Friday, October 27, 2017

HALLOWEEN MOVIE NIGHT: CHOP SUI GENERIS

The cast of Raw share a joke on set.

This year my Halloween list is going special. Instead of imagining different scenarios from popcorn flinging giggle fests to rituals of the rare, or offering the best of different subgenres etc this time I'm suggesting you slyly insert something unlike any of the others in the lineup, something of its own tribe (that's what sui generis means) and see what happens. I can't imagine running all or even a few of these back to back but inserted between a James Wan cattle-prod fest and an '80s slasher would only enrich the evening. These are not all obscure (some are on VOD) but all are in significant ways their own films. These are the movies that go to parties to stand in the corner and watch everyone else all night.

KAIRO (PULSE) (2001)
An apocalypse of loneliness spreads quietly, bleeding out from dark web ghost rooms, rendering its victims into stains on walls or swirling clouds of ash. Kyoshi Kurosawa was to continue beyond generic bounds to using horror tropes for more philosophical ends. I miss the one of this film and its time; it's effective bleakness (and others like Cure or Seance) put him firmly in his own tribe (they weren't even generically J-horror). His going nice left a gap in Japanese cinema. Once available on local DVD.

DARK WATER (2002)

A mother fighting a messy divorce settlement struggles to normalise her life with her daughter and does ok until a terrifying ghost has other ideas. One of my favourite ghost stories of all time. Do not mistake this for the English language remake. This is a Japanese film. Once available on DVD locally but now, who knows? I've still got my old Hong Kong Region 3 DVD which is outstanding quality but trumped by the Arrow Blu-Ray which came out last year.

UNDER THE SHADOW (2016)
Set in Tehran in the years immediately following the Iranian revolution of 1979. Does to state religion what Dark Water did to gender oppression and, like that masterpiece, doesn't forget to be a horror movie. The shock scene is one of the best I've seen and it's worked for ... hard. Available on Netflix.





RINGU (1998)
Perhaps less obscure than some in this list due to its more famous U.S. remake. The remake adds about twenty minutes of time wasting exposition and clods the ending with a lot of cliched pop video editing and dated-before-it's-finished CGI. Still can't decide? Do you know how you can test the strength of a pop song by singing it with a single instrument and hearing if it still works? Consider that every single effect, including the unnerving finale, of Ringu could have been done in the silent era. Only on DVD anywhere. The local release is ok (assuming you can find a copy) but the best one is the Region 1.

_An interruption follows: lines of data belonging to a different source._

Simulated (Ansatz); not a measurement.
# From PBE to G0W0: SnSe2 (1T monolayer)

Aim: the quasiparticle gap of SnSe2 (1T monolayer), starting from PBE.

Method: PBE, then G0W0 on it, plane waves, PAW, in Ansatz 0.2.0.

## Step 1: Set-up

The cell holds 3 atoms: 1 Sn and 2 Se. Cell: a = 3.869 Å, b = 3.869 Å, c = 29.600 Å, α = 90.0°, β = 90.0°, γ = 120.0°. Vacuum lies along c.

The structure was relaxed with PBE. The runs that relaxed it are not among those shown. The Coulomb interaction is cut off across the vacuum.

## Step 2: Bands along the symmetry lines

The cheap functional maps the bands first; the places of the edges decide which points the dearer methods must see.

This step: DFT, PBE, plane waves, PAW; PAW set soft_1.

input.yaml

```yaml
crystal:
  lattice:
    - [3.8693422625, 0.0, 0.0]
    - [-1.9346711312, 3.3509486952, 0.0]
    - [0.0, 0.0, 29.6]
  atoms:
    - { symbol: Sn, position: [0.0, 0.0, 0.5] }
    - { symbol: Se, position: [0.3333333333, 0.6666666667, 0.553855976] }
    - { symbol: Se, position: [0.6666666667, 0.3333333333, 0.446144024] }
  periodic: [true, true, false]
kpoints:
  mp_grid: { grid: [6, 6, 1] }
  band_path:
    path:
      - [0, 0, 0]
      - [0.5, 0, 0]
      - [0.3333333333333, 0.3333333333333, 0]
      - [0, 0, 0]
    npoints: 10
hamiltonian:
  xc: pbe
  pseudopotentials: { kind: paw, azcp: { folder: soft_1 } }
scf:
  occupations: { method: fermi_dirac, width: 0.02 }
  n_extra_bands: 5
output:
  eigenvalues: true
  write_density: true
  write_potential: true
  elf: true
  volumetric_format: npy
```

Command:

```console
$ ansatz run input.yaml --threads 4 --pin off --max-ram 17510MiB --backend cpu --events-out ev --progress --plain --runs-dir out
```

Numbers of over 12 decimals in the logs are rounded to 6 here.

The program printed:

FEBRUARY/THE BLACKCOAT'S DAUGHTER (2015)
The twist in this one is heralded early and obviously. That it courses toward that moment obscures what lies beyond that which is a yearning that should send serious chills. It dispenses with its own generic traits like stages of a Saturn rocket and, like all the best horror, grips a core of petrifying sadness. You'll have to do a little deduction or it really will look like a failed genre piece. On Stan.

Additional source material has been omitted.